A blog about cars in Aberdeen.

This is a blog about cars in Aberdeen because most people aspire to the convenience of personal motor transport, pay dearly for the privilege, provide much employment, contribute greatly in taxes, and then people expect them to ‘leave the car at home’, while their money is spent creating cycle lanes and the like for freeloading cyclists.

Tuesday 22 March 2011

Use It or Lose It!

"Use it or lose it", they say. At least that's what's said in support of the redevelopment of Aberdeen's Union Terrace Gardens. They say the gardens are unloved. They say they are underused, they say they are inaccessible. And so they will redevelop Union Terrace Gardens.

Well, what's good for the goose is good for the gander, and, we're sorry to say that despite our popular campaign to to "Save the Denburn Dual Carriageway!" ('like' us on FaceBook, 'follow' us on Twitter) this splendid urban asset remains woefully underused and at threat from those who would re-assign road-space to pedestrians, cyclists, horse riders, unicylists, clowns and the like when the Aberdeen Bypass is build in 2012.

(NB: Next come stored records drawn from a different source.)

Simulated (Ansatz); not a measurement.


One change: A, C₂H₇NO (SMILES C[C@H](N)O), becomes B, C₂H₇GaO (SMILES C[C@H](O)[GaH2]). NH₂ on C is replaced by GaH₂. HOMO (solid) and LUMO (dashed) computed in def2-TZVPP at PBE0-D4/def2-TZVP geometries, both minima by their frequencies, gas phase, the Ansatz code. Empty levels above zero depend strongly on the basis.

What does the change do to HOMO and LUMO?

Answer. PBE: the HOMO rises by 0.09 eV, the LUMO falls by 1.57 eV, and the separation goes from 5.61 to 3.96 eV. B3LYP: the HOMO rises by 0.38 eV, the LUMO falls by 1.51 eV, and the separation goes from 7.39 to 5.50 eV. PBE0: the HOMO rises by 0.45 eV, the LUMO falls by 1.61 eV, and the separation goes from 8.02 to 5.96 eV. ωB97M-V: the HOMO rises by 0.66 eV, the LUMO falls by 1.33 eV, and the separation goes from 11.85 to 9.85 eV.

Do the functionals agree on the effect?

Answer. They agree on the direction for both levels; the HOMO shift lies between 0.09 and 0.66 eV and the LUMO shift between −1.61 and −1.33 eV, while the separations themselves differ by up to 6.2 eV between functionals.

That photo was taken on Saturday lunchtime. While the rest of the town was heaving with busy keen shoppers, eager to spend their wages in support of economic growth, our city's urban highway lay deserted. Unused and unloved. It's a shame. (No pavements, though - just the way we like it. Reminds us of Houston.)

It all started in 1992 with such high hopes. Aberdeen "City and Shire" nailed it's colours to the mast with a plaque commemorating the work to improve the lot of the drivers of Aberdeen Cars in the city centre. We are not aware of any other city putting urban dual carriageway building so close to the centre of civic life. That's a granite plinth. That's a bronze plaque. It makes us proud. [sniff]


But, it's not like the old days, and unless we can make sure that Union Terrace Gardens is turned into a car-park so that induced demand for car journeys into town fills up the dual carriageway, the motor-centric policies of the past will remain but a fond memory. And unless we can improve accessibility to the Denburn Dual Carriagway by making sure that the forthcoming Denburn Corridor urban dual carriageway is one project that delivers on budget, this next picture illustrates what we will have to look forward to:


Not only does the picture show a huge economically inactive greensward with trees swaying sickeningly in the breeze on BOTH sides of the denburn transport corridor, but it also shows people ON FOOT using the carriageways of both Denburn Road and Union Terrace. What was wrong with these people? Couldn't they afford a nice carriage? They remind us of today's student protests.

So are they perhaps Victorian anarchists? Prussian agitators intent on undermining the British Class System? Suicidal suffragette terrorists? Marxist revolutionaries?

Now, as then, vigilance will see us through these difficult times.